Friday, June 23, 2017

Consequence, by Ray S


Since the beginning of time for the little I know, there have always been untold numbers of situations that resulted in serious consequence to the doer or the doee. Doubtless you may have a few situations of your own that might need to be kept secret, or some sort of cleansing-emotional confession. So goes the state of consequence = GUILT.

There are some old tired consequences such as the ones found in the King James book or the Talmud and the warnings by Nostradamus. “Watch out or there’ll be hell to pay.” Think about your ticket and fine for overtime parking. Can you still be sued for breach of promise? What about divorce or wedding vows?

Look what’s happened to good old boys and locker room parlance. Here’s the question: when is it sexual harassment and when is it dirty conversation between consenting parties? What constituted sexual harassment of the male gender, present company excluded or may be included—it depends on who, what, and when, and of course, maybe?

The devil’s in the details-how many times have we been beseeched to “REPENT” for the end is coming? And don’t forget the little red warning light that comes on with the message CHECK ENGINE, or EMPTY.

Presently we citizen’s who are registered to vote in this November’s presidential election are faced with some truly numbing consequences. But fear not because our shining peroxide white knight has this ‘fixed’ election all wrapped up. You can’t go wrong with Mr. Putin’s gang working the computers and the Fox Network and Donald’s “fact finders” grinding out more lies, lies, lies. Oh sorry, I got the wrong candidate, but that’s alright because the new Attorney General will take care of those consequences.

About global warming—another lie, and if some insignificant foreign second-rate NATO countries do have a little seacoast shrinkage, we will threaten Russia to stop producing nuclear and start shoveling Siberia into the Pacific Ocean to cool things down.

What are the consequences of all these lies about a little friendly groping? It was pretty convincing preceding the last debate with the happy maidens attesting to it was “Just like one big happy family.”

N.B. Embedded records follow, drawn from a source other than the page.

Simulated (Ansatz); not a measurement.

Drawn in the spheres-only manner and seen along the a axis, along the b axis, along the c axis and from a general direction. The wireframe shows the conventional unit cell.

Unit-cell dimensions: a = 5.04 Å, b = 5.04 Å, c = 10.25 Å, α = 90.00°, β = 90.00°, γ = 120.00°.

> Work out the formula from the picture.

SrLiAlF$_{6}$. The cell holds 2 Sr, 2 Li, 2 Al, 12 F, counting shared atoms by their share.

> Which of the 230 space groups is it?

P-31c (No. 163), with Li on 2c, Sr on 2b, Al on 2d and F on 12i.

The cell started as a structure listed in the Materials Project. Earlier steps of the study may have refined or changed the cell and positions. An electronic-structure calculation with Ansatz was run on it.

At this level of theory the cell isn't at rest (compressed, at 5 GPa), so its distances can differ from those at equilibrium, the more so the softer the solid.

To top that bit of showmanship, the Donald will present to the USA a joyful, giggling group of 426 previous contestants of Trump reality TV shows. They will bear witness to what has been sanctimoniously labeled sexual harassment by ship-jumping party members; they all were extremely pleased and somewhat aroused by the candidate’s attentions. Their payoff will be front step seats at the Trumpian Coronation.

Every day it gets more exciting. It has become a huge game of “Truth or Dare.” Hold on to your bikini, Sister. Or better yet, “Truth or Consequences” and guess what? This time no one tells the truth and every one of us gets the consequences.

P.S. do you have a valid passport for Canada?